The key is whether Trichet and his ECB colleagues believe the ructions of the last few weeks have inflicted enough damage on the euro zone's economy to warrant possible interest rate cuts, even though inflation remains far above target.

All 81 analysts polled by Reuters expect the ECB to leave rates at 4.25 percent when the Governing Council announces its monthly decision at 1145 GMT. But after a month when the credit crisis has claimed some of the biggest names on Wall Street and spread into Europe, markets will be looking to the future.

News that the U.S. Senate endorsed a reworked $700 billion bailout of the financial industry on Wednesday is likely to be welcomed by the ECB. But the plan faces a final hurdle in the House of Representatives, which rocked markets this week by rejecting an earlier version.

"We are fairly sure that Trichet will acknowledge that the last few weeks have increased the downside risks to the wider economy," said Royal Bank of Scotland economist Gareth Claase. "If he then also tones down his stance on inflation then, yes, it could pave the way for rate cuts."

"However, we think he may say that the appropriate response was injections of liquidity and capital, and that it is not necessary or helpful to adjust interest rates at the current juncture. That could surprise people on the hawkish side."

Having hit a record 4.0 percent in June and July, inflation fell for the second month in a row in September to 3.6 percent but it remains well above the ECB's ceiling of 2 percent.

Policymakers began their meeting at 0700 GMT, and Trichet will hold his post-rate decision news conference at 1230 GMT.

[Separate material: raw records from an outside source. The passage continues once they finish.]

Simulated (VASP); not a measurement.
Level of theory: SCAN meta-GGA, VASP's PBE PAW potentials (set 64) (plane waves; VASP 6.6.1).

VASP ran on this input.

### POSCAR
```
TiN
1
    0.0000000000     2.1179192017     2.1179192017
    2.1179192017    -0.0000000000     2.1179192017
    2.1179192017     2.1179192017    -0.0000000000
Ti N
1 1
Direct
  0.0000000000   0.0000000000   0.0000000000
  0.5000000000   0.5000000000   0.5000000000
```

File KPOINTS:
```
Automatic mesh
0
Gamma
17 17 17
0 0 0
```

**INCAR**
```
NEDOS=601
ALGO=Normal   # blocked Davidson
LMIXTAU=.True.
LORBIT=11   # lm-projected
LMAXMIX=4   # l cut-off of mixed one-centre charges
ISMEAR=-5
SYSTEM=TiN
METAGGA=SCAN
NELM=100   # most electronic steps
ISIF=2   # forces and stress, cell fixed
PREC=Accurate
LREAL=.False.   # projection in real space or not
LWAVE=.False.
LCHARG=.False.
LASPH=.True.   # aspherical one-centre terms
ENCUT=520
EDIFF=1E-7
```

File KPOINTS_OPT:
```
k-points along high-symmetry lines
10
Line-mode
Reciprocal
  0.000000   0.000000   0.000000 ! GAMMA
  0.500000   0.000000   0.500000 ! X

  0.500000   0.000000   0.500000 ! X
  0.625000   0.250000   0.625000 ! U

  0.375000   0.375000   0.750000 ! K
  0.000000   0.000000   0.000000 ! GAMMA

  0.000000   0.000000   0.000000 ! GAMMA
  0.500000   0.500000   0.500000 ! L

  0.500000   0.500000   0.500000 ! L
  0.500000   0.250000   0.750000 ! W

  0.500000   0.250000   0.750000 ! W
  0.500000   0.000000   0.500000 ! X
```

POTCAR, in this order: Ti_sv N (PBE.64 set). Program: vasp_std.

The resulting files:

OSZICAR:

Among economists there is a growing belief that rate cuts are now inevitable, the only question is when.

Since the ECB last met, gloomy economic data and a rise in unemployment have suggested a euro zone recession is increasingly likely while inflation fears have been eased by further drops in oil and commodity prices.

The collapse of Lehman Brothers, an unprecedented run of bank rescue deals and evidence that Europe has been sucked into the credit crisis have also fanned pessimism about the economy.

Interest rate futures imply rates will fall to 4.0 percent by the end of the year, falling further to 3.75 percent by February. Most analysts polled by Reuters, on the other hand, see a move only in the first quarter of 2009.

(For details please double click on [ECB/INT])

Some European politicians are also urging the ECB to think about rate cuts. France's European Affairs Minister Jean-Pierre Jouyet said on Wednesday that the ECB should factor in the impact on the economy of the recent financial market pandemonium. ([ID:nL1642695])

But the ECB is no stranger to French political buffeting and analysts believe it will wait for the dust from the recent turbulence to settle before reassessing its rate stance.

"We expect them (the ECB) to touch on weaker growth and that fact inflation is coming down, but we expect them to keep the separation between monetary policy and measures it is taking to deal with the credit crisis," said Jeavon Lolay, a senior economist at LloydsTSB.

INFLATION PROPHET

Last month Trichet said inflation would drop back under the bank's 2 percent ceiling only in 2010. But with the market carnage posing a fresh threat to the economy and expected to fuel further drops in oil and commodities prices, some analysts believe it will come back in line sooner.

"The key comment remains the one about the medium term risks to inflation," said RBS's Claase. "If that changes significantly then that will really mark a shift." However, this remained an unlikely scenario, he added.

"The fear of second-round effects ... may tie the ECB's hands for the time being," said UniCredit analyst Nikolaus Keis.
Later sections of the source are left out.